On Wed, Aug 19, 2020 at 08:32:59AM -0500, Eric W. Biederman wrote:
Matthew Wilcox <willy@xxxxxxxxxxxxx> writes:
On Wed, Aug 19, 2020 at 10:45:56AM +0200, Christian Brauner wrote:
On Wed, Aug 19, 2020 at 09:43:40AM +0200, peterz@xxxxxxxxxxxxx wrote:
On Tue, Aug 18, 2020 at 06:44:47PM +0100, Matthew Wilcox wrote:
On Tue, Aug 18, 2020 at 07:34:00PM +0200, Christian Brauner wrote:
The only remaining function callable outside of kernel/fork.c is
_do_fork(). It doesn't really follow the naming of kernel-internal
syscall helpers as Christoph righly pointed out. Switch all callers and
references to kernel_clone() and remove _do_fork() once and for all.
My only concern is around return type. long, int, pid_t ... can we
choose one and stick to it? pid_t is probably the right return type
within the kernel, despite the return type of clone3(). It'll save us
some work if we ever go through the hassle of growing pid_t beyond 31-bit.
We have at least the futex ABI restricting PID space to 30 bits.
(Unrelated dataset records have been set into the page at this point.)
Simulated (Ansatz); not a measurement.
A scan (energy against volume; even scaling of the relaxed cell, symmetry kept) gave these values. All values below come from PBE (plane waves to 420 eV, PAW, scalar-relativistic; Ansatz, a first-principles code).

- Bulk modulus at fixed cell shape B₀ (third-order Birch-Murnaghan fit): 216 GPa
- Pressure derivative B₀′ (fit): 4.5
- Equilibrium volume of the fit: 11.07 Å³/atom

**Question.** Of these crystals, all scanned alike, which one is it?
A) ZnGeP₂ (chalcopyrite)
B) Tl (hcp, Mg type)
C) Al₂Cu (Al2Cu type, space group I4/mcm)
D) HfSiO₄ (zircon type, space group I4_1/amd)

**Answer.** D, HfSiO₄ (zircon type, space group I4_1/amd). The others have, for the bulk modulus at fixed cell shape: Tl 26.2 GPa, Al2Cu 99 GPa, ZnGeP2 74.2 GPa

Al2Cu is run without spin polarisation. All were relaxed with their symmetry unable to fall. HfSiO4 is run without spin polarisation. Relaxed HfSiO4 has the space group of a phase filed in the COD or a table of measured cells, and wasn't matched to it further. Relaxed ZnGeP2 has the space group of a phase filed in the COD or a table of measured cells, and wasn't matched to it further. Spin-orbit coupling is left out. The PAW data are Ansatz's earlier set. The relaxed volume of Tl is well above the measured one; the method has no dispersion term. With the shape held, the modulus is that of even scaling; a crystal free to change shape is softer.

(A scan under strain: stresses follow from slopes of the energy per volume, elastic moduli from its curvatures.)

Ok, looking into kernel/futex.c I see
pid_t pid = uval & FUTEX_TID_MASK;
which is probably what this referes to and /proc/sys/kernel/threads-max
is restricted to FUTEX_TID_MASK.
Afaict, that doesn't block switching kernel_clone() to return pid_t. It
can't create anything > FUTEX_TID_MASK anyway without yelling EAGAIN at
userspace. But it means that _if_ we were to change the size of pid_t
we'd likely need a new futex API.
Yes, there would be a lot of work to do to increase the size of pid_t.
I'd just like to not do anything to make that harder _now_. Stick to
using pid_t within the kernel.
Just so people are aware. If you look in include/linux/threads.h you
can see that the maximum value of PID_MAX_LIMIT limits pids to 22 bits.
Further the design decisions of pids keeps us densly using pids. So I
expect it will be a while before we even come close to using 30 bits of
pid space.
Also because it's simply annoying to have to type really large pid
numbers on the shell. Yes yes, that's a very privileged
developer-centric complaint but it matters when you have to do a quick
kill -9. Chromebook users obviously won't care about how large their
pids are for sure.
Tbf, related to discussions last year, systemd now actually raises the
default limit from ~33000 to 4194304. Which seems like an ok compromise.
Christian